Dalmia wanted to unburden himself and he confided in his mother. She ordered him to square off immediately, retrieve his wife’s ornament and never again earn from stolen capital. She told him to get a job, earning Rs 50 per month, on which they could live comfortably. He complied with his mother’s wishes, cabled his agents to book his profits. But as luck would have it, his cable got garbled in transmission; the market rose again dramatically, and now, his profits were fifteen times his capital and he had become a very wealthy man, which laid the foundation of a vast industrial empire. When I was young, the names Tata-Birla-Dalmia were mentioned in a single breath.

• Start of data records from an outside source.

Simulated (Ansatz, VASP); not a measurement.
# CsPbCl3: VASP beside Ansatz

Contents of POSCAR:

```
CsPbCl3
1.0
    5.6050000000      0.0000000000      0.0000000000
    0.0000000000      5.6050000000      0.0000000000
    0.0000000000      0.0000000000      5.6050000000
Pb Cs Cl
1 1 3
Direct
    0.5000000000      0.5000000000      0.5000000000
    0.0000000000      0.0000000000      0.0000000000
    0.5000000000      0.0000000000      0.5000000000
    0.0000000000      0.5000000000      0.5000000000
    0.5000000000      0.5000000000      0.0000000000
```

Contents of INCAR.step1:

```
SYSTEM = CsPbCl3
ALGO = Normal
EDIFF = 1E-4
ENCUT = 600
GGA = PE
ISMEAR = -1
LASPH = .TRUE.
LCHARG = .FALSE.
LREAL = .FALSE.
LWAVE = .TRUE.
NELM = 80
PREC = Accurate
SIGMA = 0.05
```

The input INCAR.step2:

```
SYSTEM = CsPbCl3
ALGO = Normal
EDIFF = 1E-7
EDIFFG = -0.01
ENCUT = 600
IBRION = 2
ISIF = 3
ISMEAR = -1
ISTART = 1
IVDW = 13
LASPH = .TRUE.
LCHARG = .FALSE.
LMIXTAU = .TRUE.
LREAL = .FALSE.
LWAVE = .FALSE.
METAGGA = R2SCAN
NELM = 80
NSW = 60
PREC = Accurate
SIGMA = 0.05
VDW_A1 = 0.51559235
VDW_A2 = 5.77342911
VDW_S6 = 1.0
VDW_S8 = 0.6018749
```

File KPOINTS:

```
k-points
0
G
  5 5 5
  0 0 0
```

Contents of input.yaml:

Dalmia seems to have employed intuition, not unlike George Soros, when he bet against the British pound, but most Marwaris will tell you that they have a method and an art in managing risk. Despite their rationalism, the truth is that luck plays a big part.
Trust is at the heart of it
One of the lessons from Dalmia’s story is the central place of trust in business life. When Dalmia defaulted on his debt, he broke a promise, and the market punished him swiftly. By losing the trust of his peers in the market, he turned from a somebody to a nobody, a terrible thing to happen to any human being. In the world of Marwaris and Banias, the word for trust is sakh and it is linked closely to honour. It is a crucial indicator of a merchant’s standing. Sakh is at the heart of creditworthiness and business integrity and means much more than wealth and financial strength. It is acquired through an unblemished record in honouring obligations and being generous to the needy.
The legendary cotton trader Ramvilas Poddar began as a humble broker in raw cotton but soon reached an eminent position in the bazaar by quickly building a reputation for honesty and acquiring sakh within the community. This helped Poddar set up an independent brokerage and encouraged older and established firms to entrust their money to a relative newcomer in the bazaar.
GD Birla confirms the importance of sakh. In describing his life as a jute trader, he tells us that most of his transactions in buying raw jute or selling the finished product were based on the trader’s word. The commodity fluctuated on a daily basis and there were often great swings in the price between morning and evening. Sellers and brokers presented their offers on a rough sheet of paper in the morning, but the mills made their decision in the evening. The offers were invariably honoured no matter how the market had moved during the day.
Raju Kanoria, who also started his life in the jute business and went on to become president of Ficci, the prestigious chamber of commerce, corroborates that at the East India Jute and Hessian Exchange, prices were confirmed through a handshake. He adds that a similar system based on trust operated in the case of finished stock. The jute mills held finished goods in stock for buyers, against Pucca Delivery Orders (PDOs) made months in advance and the mills never dared to default on them. When Kanoria was eighteen, he had the good fortune to meet GD Birla, whose advice to the young man was ‘to trust people if you want to succeed’.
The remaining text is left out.